In an effort to strengthen Princeton's commitment to the study of race, the University is establishing a Center for African-American Studies to replace the 37-year-old program of the same name, President Tilghman announced yesterday.
The center will double the program's faculty, expand course offerings and, eventually, offer an undergraduate major. Following renovations, it will be housed in Stanhope Hall.
"As a University dedicated to 'the nation's service and the service of all nations,' Princeton must be in a position to contribute to this quest through research that yields valuable insights into the nature of racial identity and social justice, and through education that trains new generations of leaders to solve problems that have persisted too long, both in this country and abroad," Tilghman said in a statement.
Princeton is the only Ivy League university that does not offer a bachelor's degree in African-American Studies.
The addition of an African-American Studies major may reshape the University's rigid conception of majors. "This University proceeds cautiously before offering new majors, and with good reason," Tilghman said. "The academic major is our primary instrument for ensuring that undergraduate education at Princeton has the depth that comes from rigorous disciplinary training."
Because of the independent work component of all Princeton majors, the University must also consider the complications of junior papers or senior theses in African-American Studies with no other departmental affiliation. "Experience has taught us that there are risks associated with establishing a new major in a field that mixes disciplines and methods in novel and innovative ways," Tilghman said.
Center or department?
Though the committee considered creating an African-American Studies department, they decided to form a center instead. The center, while still capable of hiring faculty independently, could also retain an interdisciplinary reach.

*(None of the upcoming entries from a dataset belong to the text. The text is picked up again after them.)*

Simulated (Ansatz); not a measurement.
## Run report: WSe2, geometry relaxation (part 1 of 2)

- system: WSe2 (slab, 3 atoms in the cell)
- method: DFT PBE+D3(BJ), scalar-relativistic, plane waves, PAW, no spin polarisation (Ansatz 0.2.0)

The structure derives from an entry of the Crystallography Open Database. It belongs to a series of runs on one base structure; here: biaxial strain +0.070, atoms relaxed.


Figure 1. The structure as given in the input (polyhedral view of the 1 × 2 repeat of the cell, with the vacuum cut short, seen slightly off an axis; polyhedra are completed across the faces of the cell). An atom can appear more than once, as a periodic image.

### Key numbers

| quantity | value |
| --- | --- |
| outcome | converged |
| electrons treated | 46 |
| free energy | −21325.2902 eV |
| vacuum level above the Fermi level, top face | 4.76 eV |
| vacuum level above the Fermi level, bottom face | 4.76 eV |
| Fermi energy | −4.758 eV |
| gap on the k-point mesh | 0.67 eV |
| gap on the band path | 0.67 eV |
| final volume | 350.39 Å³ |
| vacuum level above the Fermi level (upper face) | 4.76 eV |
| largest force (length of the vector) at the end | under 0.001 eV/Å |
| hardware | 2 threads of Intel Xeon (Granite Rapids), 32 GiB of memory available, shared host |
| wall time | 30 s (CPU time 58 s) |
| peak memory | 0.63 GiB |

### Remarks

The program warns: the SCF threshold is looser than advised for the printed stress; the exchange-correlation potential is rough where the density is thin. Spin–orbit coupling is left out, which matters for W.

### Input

Committee member Daniel Rodgers, a history professor and former department chair, explained that the usual University structures for an academic area — a department, a program, a school — were not right for African-American Studies. "We didn't want to take one of the institutional organizations typically used. We wanted to do something nobody, no other university, had done."
English professor Valerie Smith, who will direct the center, said in an email that "[the committee] thought that a Center would have a broader impact on the intellectual life of the University and on the production of knowledge in the field of African-American Studies than a department would."
The center will sponsor freshman seminars and sophomore courses, as well as a two-semester course for graduate students from different departments "to explore the significance of race in American life and institutions, and in the global context," Smith said.